2,000 Miles for Thanksgiving Dinner

Sam Black

I don’t know about you, but Kathy and I chose Lake Superior/Duluth as a place to live back in 1995, and our Oklahoma and Texas family members wondered what went wrong in our brains. Therefore, at least once each year, we point the car south on Interstate 35 and drive one thousand miles to visit family, then drive one thousand miles back to the north to find our home. Getting family to come to Duluth, even in the ‘abundant warmth’ of high summer, has been a challenge for two and a half decades. 
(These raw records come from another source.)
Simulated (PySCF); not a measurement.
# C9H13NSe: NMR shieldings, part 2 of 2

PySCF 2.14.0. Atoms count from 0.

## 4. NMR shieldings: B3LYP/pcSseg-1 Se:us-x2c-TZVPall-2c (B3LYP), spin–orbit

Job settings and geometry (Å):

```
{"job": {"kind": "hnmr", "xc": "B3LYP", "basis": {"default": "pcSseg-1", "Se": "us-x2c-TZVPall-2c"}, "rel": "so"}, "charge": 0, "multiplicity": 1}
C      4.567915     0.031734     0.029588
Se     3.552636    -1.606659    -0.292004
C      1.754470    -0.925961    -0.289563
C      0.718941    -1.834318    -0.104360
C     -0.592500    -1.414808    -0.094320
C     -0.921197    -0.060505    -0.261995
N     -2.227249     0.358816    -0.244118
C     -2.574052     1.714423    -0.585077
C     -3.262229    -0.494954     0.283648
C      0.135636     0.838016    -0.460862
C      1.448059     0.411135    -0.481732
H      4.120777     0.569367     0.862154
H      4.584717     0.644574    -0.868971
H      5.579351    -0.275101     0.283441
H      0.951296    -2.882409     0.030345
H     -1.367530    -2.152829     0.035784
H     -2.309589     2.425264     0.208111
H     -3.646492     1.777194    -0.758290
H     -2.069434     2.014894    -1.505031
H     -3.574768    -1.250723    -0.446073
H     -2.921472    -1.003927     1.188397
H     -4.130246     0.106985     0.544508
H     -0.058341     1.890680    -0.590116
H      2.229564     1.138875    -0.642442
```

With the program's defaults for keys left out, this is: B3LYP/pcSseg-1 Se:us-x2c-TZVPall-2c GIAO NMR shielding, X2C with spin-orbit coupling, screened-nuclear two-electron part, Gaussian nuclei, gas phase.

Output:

So we read two cozy, Scottish mysteries going down and back, and enjoyed watching the blue herons and white egrets on the lake just behind my sister’s home. As part of our holiday ritual, we assembled a gorgeous, 300 piece puzzle based on a painting called The Monarch Tree by California artist Paul Heussenstamm. Now you know what I did locally in Oklahoma City this past week.

        
New York: Metropolitan Opera Live in Duluth

I hope you were part of the modest audience for the Metropolitan Opera production of The Exterminating Angel last week. The British composer/conductor Thomas Adés produced this opera in 2011, based on a 1962 movie by Luis Buñuel with the same title. A dozen people come to the home of a wealthy couple following an opera performance, and find that they are unable to leave the reception. Several days pass before the guests finally break free from their self-imposed bondage. What do you do with a dozen (or more) people who cannot free themselves from their own sense of being stuck in time? Welcome to 2017 and the politics of the United States. 

The music was very high and very low, the drama between characters was quite tense, and two deaths occurred during the feigned imprisonment. Live opera is always captivating, and these Met matinees, ten times each year, are exceptional. I am particularly fond of newly created operas, although most of the broadcast season features well-known staples of the operatic repertoire. Thanks to the Marcus Duluth theater for bringing these HD broadcasts to Duluth.

DSSO offers its first POPS event of the season

Meanwhile, this is a week with a POPS concert by the Duluth Superior Symphony Orchestra. Singers connected with the Lyric Opera of the North (LOON) will join the DSSO Saturday afternoon (note the 3:00pm concert time!) for a December holiday special. After the concert, guests are invited to wander through the Bentleyville light show in the Bayfront Park next door. 

Duluth Playhouse and a classic Christmas tale

This very Thursday - when The Reader starts appearing - A Christmas Carol will open on the main stage at The Duluth Playhouse. You can watch Scrooge, Cratchit, and Tiny Tim express their emotional issues with local actors in all the roles. This will be on stage through December 17 if you plan to attend.

The Rose Ensemble returns to Duluth

On the 14th of December, The Rose Ensemble will revisit music from Malta in a performance at Pilgrim UCC on E. 4th Street. This very gifted group of singers from St. Paul will share mostly unaccompanied choral music from the Renaissance generations of musicians who lived on the island of Malta. If you adore choral music as much as I do, every performance of The Rose Ensemble is a required event. 

Tickets for all of these events are available online, as well as at the door before the performance. I look forward to seeing you at Duluth-Superior music-drama-artistic venues during this coming active month of December.